Before you begin to teach zero beginners who do not know Roman script, it can help to have some idea of the writing system they use. It may be pictographic, like Chinese, or have a different character for each syllable, like Burmese and the Devanagatri script used in Nepal. Or, it may use an alphabet to build words, like Arabic and Hebrew.
Some teachers find that Chinese-speakers respond well to a ‘whole word’ approach to learning that begins with the overall shape of the word preceding listening and speaking (so the reverse of the usual ELT practice). This mimics the way Chinese pictograms are learned.
Teachers working with students who use a syllabary might find it useful to spend some time focussing on one-syllable minimal pairs like bid, bad, bed, and show what happens when the vowel changes, and when a ‘silent’ letter is added which changes the vowel such as bid, bide, bird, or bad, bade, bard.
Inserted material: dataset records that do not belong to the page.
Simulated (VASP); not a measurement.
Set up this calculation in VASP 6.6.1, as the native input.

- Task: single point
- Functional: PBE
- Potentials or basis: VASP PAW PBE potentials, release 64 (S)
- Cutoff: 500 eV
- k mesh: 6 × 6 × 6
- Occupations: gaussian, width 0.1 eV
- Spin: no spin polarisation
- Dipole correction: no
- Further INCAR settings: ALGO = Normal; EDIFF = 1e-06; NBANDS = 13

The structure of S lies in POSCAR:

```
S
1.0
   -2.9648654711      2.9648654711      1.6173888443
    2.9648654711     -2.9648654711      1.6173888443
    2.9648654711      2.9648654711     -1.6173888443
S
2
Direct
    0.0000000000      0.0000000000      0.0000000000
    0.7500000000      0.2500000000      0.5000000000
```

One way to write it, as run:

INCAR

Users of Arabic script, including speakers of Farsi, Urdu and Afghan languages like Dari, are not only learning a new alphabet, they have to read and write from left to right instead of right to left and get to grips with English vowel sounds which are not only very different in sound, but are also always written. In Arabic script, short vowels are often not written at all (causing a similar but reverse difficulty for learners of Arabic).
“All aspects of writing in English cause major problems for Arabic speakers, and they should not be expected to cope with reading and writing at the same level or pace as European students who are at a similar level of proficiency in oral English.” Swan M and Smith B, Learner English CUP 1987.